« Back


Sermon; Advent 4C; Luke 1:39-55

Today we hear the story of what has been dubbed, “The Visitation.” This is the time when Mary, after agreeing to be part of God's plan as announced by Gabriel, runs off to visit her cousin Elizabeth, who is also a key player in this story and experiencing a miraculous pregnancy of her own.

Upon her arrival, Elizabeth's unborn child leaps for joy, Elizabeth offers a blessing, and Mary responds with the Magnificat.

The Magnificat just might be the greatest hymn/prayer of leveling ever produced. It is politically subversive. It is full of hope. It looks forward to the time when all of those man-made mountains are flattened and valleys uplifted, thereby resulting in turning despair into joy. It proclaims how things will be at the coming of the Lord. There is much to be said, and much has been said, about how the Magnificat is one of the most socially, politically, and economically dangerous pieces of literature we have.

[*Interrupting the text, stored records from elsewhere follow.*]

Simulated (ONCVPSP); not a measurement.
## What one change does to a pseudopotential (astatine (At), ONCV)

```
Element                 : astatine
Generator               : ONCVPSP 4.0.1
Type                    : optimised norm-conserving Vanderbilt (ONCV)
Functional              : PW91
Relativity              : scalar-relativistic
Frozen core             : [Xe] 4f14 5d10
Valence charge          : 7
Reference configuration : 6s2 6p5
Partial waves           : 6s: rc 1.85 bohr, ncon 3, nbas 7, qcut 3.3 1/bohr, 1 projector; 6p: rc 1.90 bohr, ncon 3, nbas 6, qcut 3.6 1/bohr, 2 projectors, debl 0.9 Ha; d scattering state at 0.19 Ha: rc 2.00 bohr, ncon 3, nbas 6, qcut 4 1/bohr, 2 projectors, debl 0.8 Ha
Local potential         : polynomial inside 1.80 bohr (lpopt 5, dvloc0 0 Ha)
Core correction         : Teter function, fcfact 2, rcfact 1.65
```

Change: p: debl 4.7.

But before we get into that, we need to back up a few verses.

We need to back up to the last words spoken by Elizabeth: And blessed is she who believed that there would be a fulfillment of what was spoken to her by the Lord.

Blessed is she who believed. This is important.

Without belief, Mary would not have agreed to participate in this outlandish plan. Without belief, the Magnificat becomes just another pipe dream. Yes, the Magnificat sings of the coming of the Lord. Yes, the Magnificat glories in promises fulfilled. Yes, the Magnificat is deeply subversive to our way of life. But it is through belief that makes it possible.

Belief is sometimes a hard thing to get a grasp on. Sometimes belief is presented as something simple that will result in great things. If you only believe, you will be healed. If you only believe, you can close your eyes, click your heels together three times, and go home.

Sometimes it's used as a punishment. If you really believed, they wouldn't have died. And other like-sentiments.

But belief is more complicated than that. Sometimes what we believe happens within our seeing, such as Mary's belief that God has looked upon her with favor. More often than not, what we believe is yet to come, such as when Abraham was told he would be the father of a great nation. This is Advent – belief in the already and not yet go hand in hand.

One reason belief is complicated is because we believe in a God who, when asked, “Who should I say sent me?” said, “Tell them, 'I Am' sent you.” And in a confrontation with the religious leaders, Jesus said, “Before Abraham was, I am.”

For us, we experience time, past and present, and look forward to the future. But for God, there is no past and no future, there just is. God is self-defined as “I Am.” This makes the fulfillment of the kingdom problematic for us, because it is a future, yet-to-happen event. For God, it already is.

Another reason belief is complicated is because we must act on it.

It's not enough to say, “I believe in God.” It's not enough to recite the Creed. It's not enough to hear the Magnificat and admire how beautiful it is. We need to ask ourselves, both as individuals and as a church body, “What is it we are called to do?”

That question should be the foundation of this parish and our faith.

What is it we are called to do? We are called to worship, welcome, serve, and encourage. These are tangible things that our belief leads us to act on.

When we act on our belief, God will look with favor upon us. When we act on our belief, we can envision a time when the proud will be scattered, the powerful brought down, the lowly lifted up, and the hungry filled.

It's easy to believe when things are going well. It's much harder to believe when things are difficult. This is the tension we live into, this is the tension of Advent, and this is the tension Mary lived into.

May we follow the example of Mary and risk believing in God's promises that are not yet come but already here. And may that risk lead us to act on behalf of God in a world that sorely needs a righteous example.